The Rice University and University of Graz team is in first place in the inaugural international Nanocar Race in Toulouse, France, April 28, finishing a 150-nanometer course — the width of two human hairs — in about one-and-a-half hours. (The allotted finish time is 30 hours.)
The team led by Rice chemist James Tour and Graz chemist Leonhard Grill deployed a two-wheeled vehicle with adamantane tires on its home track in Graz, Austria, achieving a speed of 95 nanometers per hour.
The Swiss Nano Dragster team is in second place, finishing the course five hours later.
An interviewer discussing the competition on YouTube with Tour and Grill said, “Of course, this race continues. We want to see if their car is really strong enough to resist 36 hours of electric volts and jolts.”
Because the scanning tunneling microscope track in Toulouse could only accommodate four cars, two of the six competing international teams — Ohio University and Rice-Graz — ran their vehicles on their home tracks and operated them remotely from the Toulouse headquarters.

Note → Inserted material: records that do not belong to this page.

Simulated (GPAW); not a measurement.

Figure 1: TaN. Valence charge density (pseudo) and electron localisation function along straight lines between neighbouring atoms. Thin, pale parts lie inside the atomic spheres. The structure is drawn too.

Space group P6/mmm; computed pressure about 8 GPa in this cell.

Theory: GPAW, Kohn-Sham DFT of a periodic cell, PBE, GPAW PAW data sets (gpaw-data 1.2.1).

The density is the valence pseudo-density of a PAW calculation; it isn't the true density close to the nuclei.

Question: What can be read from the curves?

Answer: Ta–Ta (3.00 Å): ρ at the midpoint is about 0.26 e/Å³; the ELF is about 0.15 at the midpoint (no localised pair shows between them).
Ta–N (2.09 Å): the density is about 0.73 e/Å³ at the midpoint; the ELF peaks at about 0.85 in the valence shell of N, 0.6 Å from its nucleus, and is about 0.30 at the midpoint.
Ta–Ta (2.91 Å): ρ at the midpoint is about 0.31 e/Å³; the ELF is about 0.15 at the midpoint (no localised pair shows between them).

The Rice-Graz car, called the Dipolar Racer, was designed by Tour and former Rice graduate student Victor Garcia-Lopez and raced by the Graz team, which included postdoctoral researcher and pilot Grant Simpson and undergraduate and co-pilot Philipp Petermeier.
The Rice-Graz team won despite a handicap, Tour said. “We had to go 150 nanometers around two pylons instead of 100 nanometers since our car was so much faster,” he said. The race began at 4 a.m. Houston time, and the teams were delayed by a yellow flag for about an hour due to other teams’ crashed software, he said.
The cars were driven across a gold surface in a vacuum near absolute zero by electrons from the tips of microscopes in Toulouse and Ohio, but the Rice-Graz team got permission to use a silver track at Graz. “The gold surface was the surface of choice, so we tested it there, but it turns out it’s too fast,” Grill said. “It’s so fast, we can’t even image it.”
The team got permission from organizers to use the silver surface to slow its car down enough to see with the microscope, he said.
The purpose of the competition, according to organizers, was to push the science of how single molecules can be manipulated as they interact with surfaces.
“This is so gratifying,” said Tour, whose lab has been working on nanocars since 1998. “We chose our fastest wheels and our strongest dipole so that it could be pulled by the electric field more efficiently. We gave it two (side-by-side) wheels to minimize interaction with the surface and to lower the molecular weight.
“This is the beginning of our ability to demonstrate nanoscale manipulation with control around obstacles and speed and will pave the way for much faster paces and eventually for carrying cargo and doing bottom-up assembly.